I have a large int array from 0 to 102005 which represents time. When I receive the information from the array about the birth and death years for a dinosaur, I iterate through the array and increment those elements. This is the first for loop.

The second for loop simply iterates through the whole array to find the maximum time.

At first glance, this looks to be between linear and quadratic time, but the constraints are not given so I’m not sure if this is a fast enough solution. If it isn’t, one potential optimization is to keep track of the minimum and maximum elements in years[]. With this, I could just iterate between those two values rather than searching through the whole array to find the maximum. For example, with the sample input, my minimum would be -80000 and my maximum would be 2004 (not because they are the end elements, but because they are the lowest and highest elements in the array), and instead of iterating from 0 to 102005 to find the maximum, I would just need to iterate from 20,000 to 102004. I did not include this, but it can be easily added.

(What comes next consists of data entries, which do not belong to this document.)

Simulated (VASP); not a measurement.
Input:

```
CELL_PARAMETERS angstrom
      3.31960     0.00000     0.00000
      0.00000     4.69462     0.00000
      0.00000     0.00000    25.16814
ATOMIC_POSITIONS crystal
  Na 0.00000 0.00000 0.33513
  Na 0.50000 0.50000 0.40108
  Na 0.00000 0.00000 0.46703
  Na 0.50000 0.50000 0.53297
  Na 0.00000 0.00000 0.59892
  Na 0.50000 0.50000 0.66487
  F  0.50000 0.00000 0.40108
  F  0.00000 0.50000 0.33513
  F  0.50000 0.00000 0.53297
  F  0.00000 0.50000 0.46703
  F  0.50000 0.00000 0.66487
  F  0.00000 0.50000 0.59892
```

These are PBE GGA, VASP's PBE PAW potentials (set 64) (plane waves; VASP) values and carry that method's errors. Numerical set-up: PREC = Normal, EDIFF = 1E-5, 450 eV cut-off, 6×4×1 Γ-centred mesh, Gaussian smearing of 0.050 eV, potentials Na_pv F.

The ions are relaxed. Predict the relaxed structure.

For those of you who do the USACO Training Gateway, this problem is almost completely identical to the 1.2 problem Milking Cows. If you are new to programming, this should be an incentive to do more practice because the chances of you finding a problem you’ve already solved is much greater than if you did not do practice.

And a note to the problem setter: A better idea would be to, instead of using years, use a smaller quantity such as seconds, minutes, or at least days. There is a lot of potential overlap with using a large time quantity such as year. For example, suppose there are two dinosaurs, Dinosaur A and B. Dinosaur A could have a death year of 2000 and Dinosaur B could have a birth year of 2000. However, Dinosaur A could have died in January whereas Dinosaur B could have been born in December. Consequently, they would not be alive at the same time. We are forced to assume that all these dinosaurs have died and were born at the same time on the same day in each year. If you’d like, you may simply state that we could assume the above statement. But without it, there is too much overlap to correctly identify how many dinosaurs were alive at one point in time.